I am sure the Tánaiste will agree that over the last two and a half years, since the British public took a decision to leave the European Union without any blueprint laid down as to what that meant, an inordinately long time has been spent on the intractable issue of the withdrawal agreement and its implications. We should always remind ourselves that the withdrawal treaty is the end of the beginning. It is no substitute for a full, mature relationship between the United Kingdom and the European Union. In the meantime, relationships on all fronts have been damaged as a result of Brexit - North-South relations and the UK-Ireland relationship and there has been polarisation in the North.
The incoherence of British politics has exacerbated the situation, with the failure of the British Parliament to lay out a coherent blueprint as to what it wants. I believe the British Prime Minister has demonstrated good faith in terms of upholding the Good Friday Agreement and avoiding a hard border. The documentation published last evening reflects that, as does the withdrawal agreement itself. It is important to point out, and I am sure the Tánaiste will agree, that a no-deal Brexit would be devastating for the United Kingdom, Ireland and the European Union and must be avoided. Its impact on livelihoods and businesses, particularly the agrifood industry, would be very damaging. Given the crisis in our beef industry, a no-deal Brexit, if it were to happen, would essentially wipe out the sector.
A no-deal Brexit would also represent a monumental failure of politics on all sides. That is why it was important to compromise and agree to some changes. Taken together, the documentation agreed yesterday, namely, the joint instrument and the unilateral declaration concerning the withdrawal agreement, represents movement on the European Union side. It potentially allows the UK to wriggle out of the withdrawal agreement, albeit in a convoluted and long legal journey. The legal opinion of the United Kingdom's Attorney General is worth reading in full. He makes the point that there is new material and new legal obligations on the EU in terms of the speed at which negotiations should be concluded and that the risk is reduced on the UK side.

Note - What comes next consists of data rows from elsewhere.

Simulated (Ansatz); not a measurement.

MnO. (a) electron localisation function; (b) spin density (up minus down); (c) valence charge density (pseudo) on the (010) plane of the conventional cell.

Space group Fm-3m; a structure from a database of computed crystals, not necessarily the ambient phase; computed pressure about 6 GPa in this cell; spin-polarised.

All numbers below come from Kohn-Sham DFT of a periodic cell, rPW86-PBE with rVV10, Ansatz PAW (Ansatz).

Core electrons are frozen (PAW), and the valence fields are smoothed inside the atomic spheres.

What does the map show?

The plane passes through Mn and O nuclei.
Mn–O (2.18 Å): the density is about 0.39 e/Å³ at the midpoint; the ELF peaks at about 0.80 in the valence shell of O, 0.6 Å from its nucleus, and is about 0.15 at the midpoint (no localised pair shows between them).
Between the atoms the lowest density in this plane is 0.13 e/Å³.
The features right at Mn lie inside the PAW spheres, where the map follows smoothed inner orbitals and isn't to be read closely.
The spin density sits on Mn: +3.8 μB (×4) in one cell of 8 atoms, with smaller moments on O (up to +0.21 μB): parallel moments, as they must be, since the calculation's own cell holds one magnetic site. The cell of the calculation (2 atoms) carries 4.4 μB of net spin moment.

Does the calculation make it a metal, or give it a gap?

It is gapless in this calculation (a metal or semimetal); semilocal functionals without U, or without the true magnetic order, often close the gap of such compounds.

However, a legal opinion is one thing, a political decision is another. This is a fundamentally political issue, with which the British Parliament has to grapple. I will not speculate on that. The question I want to ask the Tánaiste is this. In the event of the agreement being rejected, what happens next in terms of developments? Does the Tánaiste agree that yesterday's agreement marks a significant development from December's agreement? In the event of a negative vote in the House of Commons this evening, does the Government support an extension to facilitate further reflection? Is the Tánaiste of the view that every effort must be made to avoid a no-deal Brexit?